The proposed United Airlines-US Airways merger would likely be detrimental to far more of America’s flying public than it would benefit, a congressional investigation released today concluded.
The General Accounting Office study also found the $4.3 billion deal, which would allow United, already the world’s largest carrier, to dwarf by far its next-largest competitor, would touch off other airline mergers. That has been a major worry of both congressional critics and federal regulators still considering the proposed pairing.
“If this merger goes forward, customers will have little choice, few options, higher fares and reduced service,” said Rep. Jim Oberstar, D-Minn., ranking member of the House Transportation Committee, who requested the report from Congress’ investigative arm.
The GAO investigation found the merger of the nation’s largest and sixth-largest airlines, first announced seven months ago, would have a far larger impact than Northwest Airlines’ proposal to acquire a controlling stake in Continental Airlines. Northwest agreed to sharply diminish the deal in an out-of-court settlement after the Justice Department challenged it in court.
The United-US Airways combination would control more than 25 percent of the U.S. market and take in close to $9 billion more in revenue than the next-largest carrier, the report concluded.
“The merger of United and US Airways as proposed, even with the divestiture of selected assets to the new DC Air, would create an airline so large and with dominance in so many markets that, according to airline observers, it would spur further industry consolidation,” the GAO said.
‘Pro-Competitive,’ Says Airline
United spokesman Andy Plews said the airlines disagree with the GAO’s conclusions.
“The facts are, from our perspective, the merger is pro-competitive,” Plews said. He cited planned new routes and increased access for small markets.
In a statement, US Airways criticized Oberstar for saying the report supports his opposition to the merger plan.
“Given that the report, on its own terms, failed to take into account US Airways’ financial position — and given that the status quo is not an option — the GAO’s mixed review of the merger … is no surprise,” the statement said.
US Airways contends that because its costs of operation are so large, the highest in the industry, its only hope for survival is a merger.
Eliminating Choice in Many Markets
GAO investigators concluded that the merger has the potential to reduce competition in 290 of the top 5,000 U.S. markets, or city-pairs, in which about 16 million passengers traveled in 1999. For 43 of those, serving 4.1 million people, competition could be eliminated.

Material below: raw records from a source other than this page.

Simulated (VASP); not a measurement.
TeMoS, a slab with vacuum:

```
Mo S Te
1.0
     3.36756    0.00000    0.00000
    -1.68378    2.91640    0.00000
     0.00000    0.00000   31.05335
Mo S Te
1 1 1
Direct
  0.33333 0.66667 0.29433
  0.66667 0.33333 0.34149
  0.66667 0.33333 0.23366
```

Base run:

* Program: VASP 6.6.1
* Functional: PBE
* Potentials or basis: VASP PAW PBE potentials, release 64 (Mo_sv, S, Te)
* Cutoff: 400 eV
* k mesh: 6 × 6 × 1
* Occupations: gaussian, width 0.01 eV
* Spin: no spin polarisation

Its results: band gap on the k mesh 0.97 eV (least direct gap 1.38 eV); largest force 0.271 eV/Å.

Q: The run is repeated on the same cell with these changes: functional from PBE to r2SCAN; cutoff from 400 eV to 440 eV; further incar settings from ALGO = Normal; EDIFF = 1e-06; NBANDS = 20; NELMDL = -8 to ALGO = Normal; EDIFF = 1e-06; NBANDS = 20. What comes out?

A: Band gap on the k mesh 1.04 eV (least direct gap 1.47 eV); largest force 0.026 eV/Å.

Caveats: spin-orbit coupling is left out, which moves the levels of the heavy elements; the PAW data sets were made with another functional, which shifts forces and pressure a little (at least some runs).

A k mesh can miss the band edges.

The deal also would increase significantly the number of markets in which a single airline operates more than half the flights. The new airline would dominate 1,156 of the top 5,000 pairs, affecting 61.1 million passengers, the GAO said.
Finally, the merger could make “potential entry by new airlines in key markets more difficult,” the study concluded.
The report noted some possible benefits. GAO investigators agreed with United and US Airways executives who have argued it would provide customers with more nonstop and direct service and expand available frequent-flyer destinations.